All in all, most of it boils down to how g-code is normalized, and also that Smoothie originally is a 3D printer firmware. Note also that this specific issue with G0 might be "fixable" with the default_seek_rate in the configuration of Smoothie, and that there was a bug in probing (it used G0 in the background and corrupted its value -- something that makes no sense in the usual interpretation). Set the default seek rate to your maximum machine speed and you will probably get a more compatible mode (but better set it to the slowest axis as it can still overshoot the value when moving on multiple axes at the same time -- another weird "feature").

5) Spindle control

I was not able to control my spindle but I think I misconfigured something as many other could fix it (M3+speed then M5). Handling the spindle manually as I was recommended initially is a no-go: it is both annoying and risky (I broke some more end mills).

Is Smoothie actually ready for milling?

I certainly do not want to sound harsh: Smoothieware is a brilliant piece of software engineering, and it is open source, free to use. Anyone can contribute to it (or try to...). It really shines for 3D printing, and the documentation is outstanding. Many of you know I really liked and promoted it for 3D printing during the last years.

But I feel like some important fixes need to be done before it becomes as friendly for CNC milling.

I really did not expect these behaviors (or lack of), hence this post. If I had known beforehand, I would probably have used another board. Now, I cannot even simply wait and see because of the broken tool change procedure. But I feel like I switched too early in order to stay as productive at least as before.

...when a dirt cheap Arduino Nano and a DB25 work enough?

I ended up checking the lastest GRBL first hand, with the highly skilled job you can see below: wiring a Arduino Nano directly to a DB25, which plugs into the existing stepper controller...

Note: I need to give MachineKit a try, based on a BeagleBone Black and a Replicape shield (together they make a marvelous setup, and it brings a full-featured Linux to the deal).

Back to GRBL on a dump Arduino Nano... I must admit they work for 3 axes to the point I cannot tell the difference with Smoothie or LinuxCNC.

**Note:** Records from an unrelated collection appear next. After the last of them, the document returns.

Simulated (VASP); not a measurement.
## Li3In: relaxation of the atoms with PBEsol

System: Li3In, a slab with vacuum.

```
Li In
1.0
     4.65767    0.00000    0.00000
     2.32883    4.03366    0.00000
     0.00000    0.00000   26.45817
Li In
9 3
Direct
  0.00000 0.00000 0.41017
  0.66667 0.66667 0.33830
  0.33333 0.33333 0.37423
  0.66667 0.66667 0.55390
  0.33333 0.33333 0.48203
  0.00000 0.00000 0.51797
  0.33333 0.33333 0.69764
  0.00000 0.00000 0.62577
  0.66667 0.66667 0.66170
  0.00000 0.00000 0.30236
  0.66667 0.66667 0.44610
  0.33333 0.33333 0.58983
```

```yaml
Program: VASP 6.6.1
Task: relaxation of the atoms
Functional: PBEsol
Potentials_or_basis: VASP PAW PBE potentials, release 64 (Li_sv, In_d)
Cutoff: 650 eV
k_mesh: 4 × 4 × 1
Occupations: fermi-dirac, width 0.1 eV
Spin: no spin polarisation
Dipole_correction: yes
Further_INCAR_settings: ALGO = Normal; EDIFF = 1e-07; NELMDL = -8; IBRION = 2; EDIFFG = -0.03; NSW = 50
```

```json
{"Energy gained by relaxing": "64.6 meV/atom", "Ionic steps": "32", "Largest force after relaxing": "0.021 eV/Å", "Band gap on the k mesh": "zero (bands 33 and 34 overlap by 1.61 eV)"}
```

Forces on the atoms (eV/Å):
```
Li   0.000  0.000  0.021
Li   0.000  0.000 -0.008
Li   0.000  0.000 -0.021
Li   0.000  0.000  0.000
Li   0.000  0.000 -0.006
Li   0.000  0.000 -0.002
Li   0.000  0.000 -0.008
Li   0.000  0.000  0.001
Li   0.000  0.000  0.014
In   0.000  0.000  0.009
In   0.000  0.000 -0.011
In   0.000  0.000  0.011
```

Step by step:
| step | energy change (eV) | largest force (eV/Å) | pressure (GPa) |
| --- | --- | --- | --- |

A quick and dirty hack with an Arduino Nano, which runs GRBL v1.1 (fully supported by bCNC).
When you already have the stepper drivers as here, a $5 setup like this works so well
that using a $100 Smoothieboard is kind of silly for a CNC.
This  $30 GRBL all-in-one 3 axis controller will drive
engravers and laser cutters. But you can get a much powerful
setup at the same price with three TB6560 3A drivers.
I did not expect it, because I remember two years ago the impressive improvement after I ditched an Arduino-based RAMPS which could barely move a CoreXY printer, and switched to a shiny $150 Smoothiebobard X5.

Admittedly, I did not check how good the signal is here with a scope (i.e. how large is the jitter?). But the sound is almost identical and speed and accelerations are identical... so it must be pretty OK.

Moreover, I eventually can hold the job immediately, even within a long move (a really cool feature that was introduced with GRBL 1.1).

Now, keep in mind that you still need the stepper drivers. They are included on the Smoothieboard (they are not really powerful though). But there are plenty to buy on the web for as low as $7 per axis. So if you add a $5 Arduino Nano, then you are done, and you will run a flawless firmware that is extremely well supported by most CAM.

Still... issues with GRBL on an Arduino!

When your need is only to drive a 3 axis CNC I would say: no drawbacks.

I highly suggest going with an Arduino and GRBL 1.1 until Smoothieware is "fixed" for CNC milling and engraving. Now, if you already bought a Smoothieboard, then keep it for a better use, like driving a 3D printer. It has it all, it was designed for 3D printing, so it brings all the needed extra electronics to drive the stepper motors and the heated elements alike. This extra is lost money for a CNC.

In my case, however, GRBL on an Arduino is still a temporary solution.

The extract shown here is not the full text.